From: Wu Fengguang <fengguang.wu@intel.com>
To: Mel Gorman <mel@csn.ul.ie>
Cc: KOSAKI Motohiro <kosaki.motohiro@jp.fujitsu.com>,
Rik van Riel <riel@redhat.com>,
Christoph Lameter <cl@linux-foundation.org>,
"Zhang, Yanmin" <yanmin.zhang@intel.com>,
"linuxram@us.ibm.com" <linuxram@us.ibm.com>,
linux-mm <linux-mm@kvack.org>,
LKML <linux-kernel@vger.kernel.org>
Subject: Re: [PATCH 1/3] Reintroduce zone_reclaim_interval for when zone_reclaim() scans and fails to avoid CPU spinning at 100% on NUMA
Date: Tue, 9 Jun 2009 21:38:04 +0800 [thread overview]
Message-ID: <20090609133804.GB6583@localhost> (raw)
In-Reply-To: <20090609094050.GL18380@csn.ul.ie>
On Tue, Jun 09, 2009 at 05:40:50PM +0800, Mel Gorman wrote:
> On Tue, Jun 09, 2009 at 05:07:35PM +0800, Wu Fengguang wrote:
> > On Tue, Jun 09, 2009 at 04:31:54PM +0800, Mel Gorman wrote:
> > > On Tue, Jun 09, 2009 at 04:25:39PM +0800, Wu Fengguang wrote:
> > > > On Tue, Jun 09, 2009 at 04:14:25PM +0800, Mel Gorman wrote:
> > > > > On Tue, Jun 09, 2009 at 09:58:22AM +0800, Wu Fengguang wrote:
> > > > > > On Mon, Jun 08, 2009 at 09:01:28PM +0800, Mel Gorman wrote:
> > > > > > > On NUMA machines, the administrator can configure zone_reclaim_mode that is a
> > > > > > > more targetted form of direct reclaim. On machines with large NUMA distances,
> > > > > > > zone_reclaim_mode defaults to 1 meaning that clean unmapped pages will be
> > > > > > > reclaimed if the zone watermarks are not being met. The problem is that
> > > > > > > zone_reclaim() can be in a situation where it scans excessively without
> > > > > > > making progress.
> > > > > > >
> > > > > > > One such situation is where a large tmpfs mount is occupying a large
> > > > > > > percentage of memory overall. The pages do not get cleaned or reclaimed by
> > > > > > > zone_reclaim(), but the lists are uselessly scanned frequencly making the
> > > > > > > CPU spin at 100%. The scanning occurs because zone_reclaim() cannot tell
> > > > > > > in advance the scan is pointless because the counters do not distinguish
> > > > > > > between pagecache pages backed by disk and by RAM. The observation in
> > > > > > > the field is that malloc() stalls for a long time (minutes in some cases)
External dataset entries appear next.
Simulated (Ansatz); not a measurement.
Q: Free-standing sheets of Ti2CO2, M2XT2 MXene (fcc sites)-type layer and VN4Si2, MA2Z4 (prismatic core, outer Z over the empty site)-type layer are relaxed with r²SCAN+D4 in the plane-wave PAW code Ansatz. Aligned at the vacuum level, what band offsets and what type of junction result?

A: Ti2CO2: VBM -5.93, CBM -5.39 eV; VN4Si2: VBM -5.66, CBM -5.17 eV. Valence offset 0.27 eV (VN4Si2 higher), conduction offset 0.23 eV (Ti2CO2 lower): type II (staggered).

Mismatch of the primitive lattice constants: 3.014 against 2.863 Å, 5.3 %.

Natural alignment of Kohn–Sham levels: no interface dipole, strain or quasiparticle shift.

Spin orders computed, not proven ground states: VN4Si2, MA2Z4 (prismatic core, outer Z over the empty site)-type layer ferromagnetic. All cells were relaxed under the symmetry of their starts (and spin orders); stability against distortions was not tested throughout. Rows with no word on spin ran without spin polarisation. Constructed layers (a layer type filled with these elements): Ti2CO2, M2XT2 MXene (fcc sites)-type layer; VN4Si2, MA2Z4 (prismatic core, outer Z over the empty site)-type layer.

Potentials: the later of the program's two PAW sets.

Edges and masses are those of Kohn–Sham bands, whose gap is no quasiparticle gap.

> > > > > > > when this situation occurs.
> > > > > > >
> > > > > > > Accounting for ram-backed file pages was considered but not implemented on
> > > > > > > the grounds it would be introducing new branches and expensive checks into
> > > > > > > the page cache add/remove patches and increase the number of statistics
> > > > > > > needed in the zone. As zone_reclaim() failing is currently considered a
> > > > > > > corner case, this seemed like overkill. Note, if there are a large number
> > > > > > > of reports about CPU spinning at 100% on NUMA that is fixed by disabling
> > > > > > > zone_reclaim, then this assumption is false and zone_reclaim() scanning
> > > > > > > and failing is not a corner case but a common occurance
> > > > > > >
> > > > > > > This patch reintroduces zone_reclaim_interval which was removed by commit
> > > > > > > 34aa1330f9b3c5783d269851d467326525207422 [zoned vm counters: zone_reclaim:
> > > > > > > remove /proc/sys/vm/zone_reclaim_interval] because the zone counters were
> > > > > > > considered sufficient to determine in advance if the scan would succeed.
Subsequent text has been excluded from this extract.